The life, work and legacy of our Boswell in paint

Sat, Feb 2, 2013, 00:00

   

Kernoff joined the Irish Friends of Soviet Russia (FOSR), a communist front organisation, on a trip to Russia in 1931 and wrote about it. On his return, Kernoff spoke at an FOSR meeting on conditions in Russia and mounted an exhibition of Soviet posters at the No 7 Stephen’s Green Gallery. In the late 1920s and early 1930s, reviews of Kernoff’s work drew attention to socialist and labour themes in his work. An Phoblacht went so far as to dub him “a revolutionary in art” with a wordplay on the idea of revolution, in regard to both his politics and artistic innovation. This side of Kernoff’s life is given little attention in the book.

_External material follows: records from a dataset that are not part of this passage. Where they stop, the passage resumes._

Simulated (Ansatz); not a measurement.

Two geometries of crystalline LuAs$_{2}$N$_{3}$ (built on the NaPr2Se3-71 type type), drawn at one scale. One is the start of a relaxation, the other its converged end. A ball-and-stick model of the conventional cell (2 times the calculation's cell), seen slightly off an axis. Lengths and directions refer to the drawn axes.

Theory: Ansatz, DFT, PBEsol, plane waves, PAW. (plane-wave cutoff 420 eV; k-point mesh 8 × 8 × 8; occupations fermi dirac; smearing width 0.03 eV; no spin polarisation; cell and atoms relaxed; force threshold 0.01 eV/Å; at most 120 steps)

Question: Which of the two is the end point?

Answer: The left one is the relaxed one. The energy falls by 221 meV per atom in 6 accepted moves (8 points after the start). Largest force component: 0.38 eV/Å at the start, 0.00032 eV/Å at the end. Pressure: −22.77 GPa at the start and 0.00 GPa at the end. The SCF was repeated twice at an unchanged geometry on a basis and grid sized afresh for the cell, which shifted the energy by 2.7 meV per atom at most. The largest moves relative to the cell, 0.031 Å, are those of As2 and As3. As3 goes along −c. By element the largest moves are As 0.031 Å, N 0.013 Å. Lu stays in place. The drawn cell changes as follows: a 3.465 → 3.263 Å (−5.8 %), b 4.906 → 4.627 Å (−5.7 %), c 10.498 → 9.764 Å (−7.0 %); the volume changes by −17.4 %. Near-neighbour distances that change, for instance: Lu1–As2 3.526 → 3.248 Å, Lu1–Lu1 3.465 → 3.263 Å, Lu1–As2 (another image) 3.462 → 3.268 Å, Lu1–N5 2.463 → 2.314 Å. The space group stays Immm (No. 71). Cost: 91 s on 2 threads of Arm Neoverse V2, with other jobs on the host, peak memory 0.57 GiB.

O’Connor is astute on certain aspects of Kernoff’s outsider status. Coming from neither a moneyed background nor Irish nationalist “aristocracy”, Kernoff needed to be prolific. Therefore his prodigious output – calculated by O’Connor at six paintings per week plus commercial jobs, illustration, design and the like – was not just evidence of an unstoppable creative impulse. It was fuelled by an urgent necessity to make a living. His expenses were reduced by living at home with a doting mother and sister. Referring specifically to the 1940s, O’Connor asserts: “In a city spending less on its paintings than most capitals in Europe, he managed to earn a living by his willingness to take any commission – as crucial to his earnings as his modesty in undertaking every kind of work.”

While so many of his contemporaries turned to bucolic Ireland for inspiration, Kernoff took to the streets, part flaneur, part urban geographer. As O’Connor puts it: “His artistic instincts would, in time, provide an archive of a vanished Dublin unrivalled in scale by any of his contemporaries.”

On other aspects of his “outsider” position, specifically his Jewishness and his left-wing politics, O’Connor is less sure-footed, falling back on easy cliche and stereotype. Kernoff’s relationship with his mother is rendered unsubtly, Mrs Kernoff being referred to as The Mammy, shorthand for a potentially smothering relationship.

O’Connor makes much of Kernoff’s affairs with married women, raising the question: how different was he from other artists and writers of the day? Without specific footnotes or source references, the broad assertions about Kernoff’s romances at times read more like gossip-column fodder than historical testimony.

The writer John Ryan, quoted in the book, captured most succinctly Kernoff’s real cultural significance: “He was our Boswell in paint.” Kernoff often placed himself as a bystander in the background of his own paintings, and likewise, here, he sometimes seems an elusive presence in the pages of his own life. It is notoriously difficult to weave the diverse threads of an artist’s life and work, plus social history, into a seamless narrative, and O’Connor doesn’t quite pull it off. Nonetheless, fans of Kernoff, both old and new, will be delighted to see his work gathered in one place and in such a beautifully produced volume.